Last May, at Cannes, I had an interesting lunch conversation with a few journalists from Paris. The topic was who is the current master of cinema. This very discussion came back to mind recently with the release of Nolan’s “Oppenheimer.”
Here’s the deal, every generation has a cinematic “master:” a director who stands above the rest in terms of artistry and groundbreaking works. This director tends to be the one who everyone else tries to catch up to. With every generation, there usually are only a few that can have the title of ‘master.’
The following is as clear a timeline as I could come up with of the designated titular masters. This starts as the conception of auteur-driven cinema was being invented, or starting to take shape, in 1950s France by the Cahiers du Cinema editorial board.
Akira Kurosawa: 1950-1958 (Rashomon, Ikiru, Seven Samurai, Throne of Blood, The Hidden Fortress)
Alfred Hitchcock: 1958 to 1960 (Rear Window, Vertigo, North by Northwest, Vertigo)
Michelangelo Antonioni: 1960-1966(L’Avventura, L’Eclisse, La Notte, Blow-Up)
Jean-Luc Godard: 1960-1964 (Breathless, A Woman is a Woman, My Life to Live, Contempt, Band of Outsiders)
Stanley Kubrick: 1963 to 1975 (Dr. Strangelove, 2001: A Space Odyssey, A Clockwork Orange, Barry Lyndon)
Francis Ford Coppola: 1972-1979 (The Godfather, The Godfather Part II, The Conversation, Apocalypse Now)
Martin Scorsese: 1976-1990 (Taxi Driver, Raging Bull, The King of Comedy, After Hours, Goodfellas)
At some point in the aughts, Paul Thomas Anderson took the throne with his staggering output. Hot on his trail were the likes of Cuaron, Lynch and Coen.
However, Anderson’s streak of films, since 1997’s “Boogie Nights,” has been unparalleled — his style, an indelible mix of Influences ranging from Altman, Kubrick and Demme set a new precedent. Did “Licorice Pizza” keep him atop the throne? I think so, for now.

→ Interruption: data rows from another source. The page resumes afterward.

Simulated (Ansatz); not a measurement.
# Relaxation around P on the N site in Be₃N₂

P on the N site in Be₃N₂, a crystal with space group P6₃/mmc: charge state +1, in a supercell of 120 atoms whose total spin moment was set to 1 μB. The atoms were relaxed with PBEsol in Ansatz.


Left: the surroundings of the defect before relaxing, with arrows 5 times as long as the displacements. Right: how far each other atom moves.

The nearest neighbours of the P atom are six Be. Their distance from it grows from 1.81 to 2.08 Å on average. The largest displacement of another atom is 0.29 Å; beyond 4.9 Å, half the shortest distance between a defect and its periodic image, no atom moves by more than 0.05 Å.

This is how I see the current state of cinema. It’s obviously very much my opinion and thoroughly up for debate. Counter-opinions should be made about this list and, because cinema is such an evolving medium, with some films aging better than others, it is almost a certainty that the reputation of these filmmakers will either blossom or stumble in the years to come.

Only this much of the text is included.